Mars is pretty hardcore when you consider the fact that its wide expanses of reddish dust hide a dragon’s hoard of rare metals beneath the surface. Now new research might actually have an explanation of why the Red Planet rocks so hard.
In a universe of hypotheses that has explored everything from extraterrestrial plate tectonics to primordial oceans, scientists have lately been gravitating toward the possibility of a massive asteroid collision, aka the “single impact hypothesis." Scientists Ramon Brasser and Steven Mojzsis have used this hypothesis to shed more light on the Martian landscape, minerals, and moons in a paper recently published in Geophysical Research Letters.
"We showed in this paper—that from dynamics and from geochemistry — that we could explain these three unique features of Mars," said Mojzsis.
In a solar system that was still relatively young, an object around the size of dwarf planet Ceres (which resides in the asteroid belt Mars is thought by some to have originated from) crashed into Mars. The collision shredded the planet’s northern hemisphere and left massive deposits of metallic elements, and the debris it left in its wake was eventually shaped into Martian moons Phobos and Deimos. Phobos is thought to be on a collision course with Mars itself in several million years.
After examining samples of meteorites that had hit Earth, Mojzsis and Brasser noted the rare metal content (think elements like iridium, osmium, and platinum) significantly exceeded their expectations. Such asteroids have pummeled Mars numerous times, which led to the estimate that its rare metal content accounts for about 0.8% of its mass. That doesn’t sound like much until you realize the mass of Mars is a staggering 1.409 lb x 10 to the 24th power. Now just try to fathom how much metal is in eight thousandths of that.

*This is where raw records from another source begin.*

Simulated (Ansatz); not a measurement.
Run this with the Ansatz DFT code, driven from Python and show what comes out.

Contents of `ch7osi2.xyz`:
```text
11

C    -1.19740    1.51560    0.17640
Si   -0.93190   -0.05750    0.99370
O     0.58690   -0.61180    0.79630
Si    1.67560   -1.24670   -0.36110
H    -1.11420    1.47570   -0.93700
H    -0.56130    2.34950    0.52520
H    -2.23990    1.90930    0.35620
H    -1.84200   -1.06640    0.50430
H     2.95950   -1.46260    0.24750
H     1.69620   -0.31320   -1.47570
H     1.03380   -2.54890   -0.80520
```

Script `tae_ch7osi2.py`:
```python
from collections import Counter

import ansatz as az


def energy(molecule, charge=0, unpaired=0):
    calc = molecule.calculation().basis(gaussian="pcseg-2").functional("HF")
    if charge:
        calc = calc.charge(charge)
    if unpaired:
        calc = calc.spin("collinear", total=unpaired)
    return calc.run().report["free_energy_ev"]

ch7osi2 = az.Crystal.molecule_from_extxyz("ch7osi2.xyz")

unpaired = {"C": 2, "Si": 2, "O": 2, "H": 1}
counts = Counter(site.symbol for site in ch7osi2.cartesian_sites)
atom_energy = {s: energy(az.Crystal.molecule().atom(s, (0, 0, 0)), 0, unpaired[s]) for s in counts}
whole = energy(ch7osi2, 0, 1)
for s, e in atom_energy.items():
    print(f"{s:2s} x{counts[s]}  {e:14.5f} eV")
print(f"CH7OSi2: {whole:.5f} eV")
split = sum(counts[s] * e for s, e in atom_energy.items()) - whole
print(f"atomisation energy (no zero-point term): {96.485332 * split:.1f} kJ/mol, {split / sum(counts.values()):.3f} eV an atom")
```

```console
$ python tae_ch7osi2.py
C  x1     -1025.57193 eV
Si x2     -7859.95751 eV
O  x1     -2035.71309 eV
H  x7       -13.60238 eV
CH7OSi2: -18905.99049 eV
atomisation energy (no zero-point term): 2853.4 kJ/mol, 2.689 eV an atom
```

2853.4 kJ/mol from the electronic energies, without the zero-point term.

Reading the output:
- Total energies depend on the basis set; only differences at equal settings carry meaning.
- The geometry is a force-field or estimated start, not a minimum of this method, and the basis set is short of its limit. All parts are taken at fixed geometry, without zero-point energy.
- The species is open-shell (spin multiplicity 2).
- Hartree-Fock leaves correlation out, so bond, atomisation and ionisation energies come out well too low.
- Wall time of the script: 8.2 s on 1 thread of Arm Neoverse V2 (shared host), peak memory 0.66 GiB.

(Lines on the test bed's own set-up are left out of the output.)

When the scientists simulated asteroid collisions to approximate the size of the celestial beast that bashed Mars, they found it to be gargantuan. Imagine something 745 miles across (around the length of California) body-slamming Mars 4.43 billion years ago. Mojzsis and Brasser believe that the areas of the planet that were Martian rock and those made of asteroid material were distinguishable in the aftermath of the impact. They were eventually blurred together by wind and erosion among other surface phenomena. Asteroids kept coming after that, but nothing so immense.
Mars also has an abundance of siderophile elements (which bond with iron) deep in its mantle. While it isn’t exactly Iron Maiden, that in itself is really metal.